Visual AI is a form of computer vision which looks at applications in the same way as the human eye and brain do with the advantage that it won't tire. AI tools add another facet to the increasing array of automation assistance that enables test engineers to keep up with the rapid development and demands of CI/CD behind today's modern apps.

The report claims that with having Visual AI onboard, quality engineers were able to create test cases 5.8x faster leading to an expansion in test coverage, increase test code stability by 3.8x and increase in the number of bugs caught in pre-production as a factor of enabling testers to provide more coverage with a 45% increase in efficiency.

The statistics in the report present an impressive set of performance benefits when compared to the leading open-source test frameworks (Cypress, Selenium and WebdriverIO). Although code-based frameworks are, by their nature, open configurable and less refined, they do provide a baseline for comparison that the vast majority of quality engineers and testers are familiar with. The report provides details around the processes and techniques that the Applitools platform used in this study that drives up these efficiencies and validates the statistics. When considering a systems approach to DevOps environments, investing in test automation tools is not an area to skimp on so looking beyond the users' enthusiasm for AI automation, there is a serious business case that managers can evaluate.

The market for test automation frameworks and tooling has seen a steady number of entrants each with a different take on how they approach testing, organisation, collaboration and reporting. AI-powered cognitive vision presents some rather novel attributes which only reports differences that are perceptible to users, ignoring invisible rendering, size and positing differences. As companies work increasingly in the UI/UX web and mobile domains, having consistency across presentation layers is of significant benefit, making the job of quality teams more effective. This report verifies that visual AI is a serious "efficiency multiplayer for automated testing" providing testers with a "superpower" that accesses every screen and page in minutes but without getting tired or making mistakes.

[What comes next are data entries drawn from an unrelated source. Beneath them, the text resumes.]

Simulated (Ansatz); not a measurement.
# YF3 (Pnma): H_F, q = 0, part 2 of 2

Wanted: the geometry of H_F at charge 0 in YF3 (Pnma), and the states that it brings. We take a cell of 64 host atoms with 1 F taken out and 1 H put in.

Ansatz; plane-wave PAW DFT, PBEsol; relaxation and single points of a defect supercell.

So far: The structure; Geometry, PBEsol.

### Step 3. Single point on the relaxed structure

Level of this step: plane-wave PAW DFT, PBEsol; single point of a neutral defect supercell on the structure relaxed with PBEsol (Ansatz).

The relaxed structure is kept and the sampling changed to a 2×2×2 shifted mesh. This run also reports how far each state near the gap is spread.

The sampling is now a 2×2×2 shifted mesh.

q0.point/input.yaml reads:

Applitools used a hackathon approach to provide real data for the report; this provides a data set from 288 independent test engineers who collectively spent over 80 workweeks of their time recording their progress. With this amount of data points, it starts to resemble real-world scenarios where different verticals, dev teams and cultures have been hands-on with the tool and investigating the benefits of visual AI as a specific branch of test automation. The main outcome of the report is that using an AI tool to monitor the rendering of UI/UX elements across the whole range of devices and browsers can improve the overall performance of the test-team. Saving time and driving up quality or, in this case, accuracy, do free up time and there are obvious benefits in this for test teams; this report provides some data and cases illuminating the case for visual AI.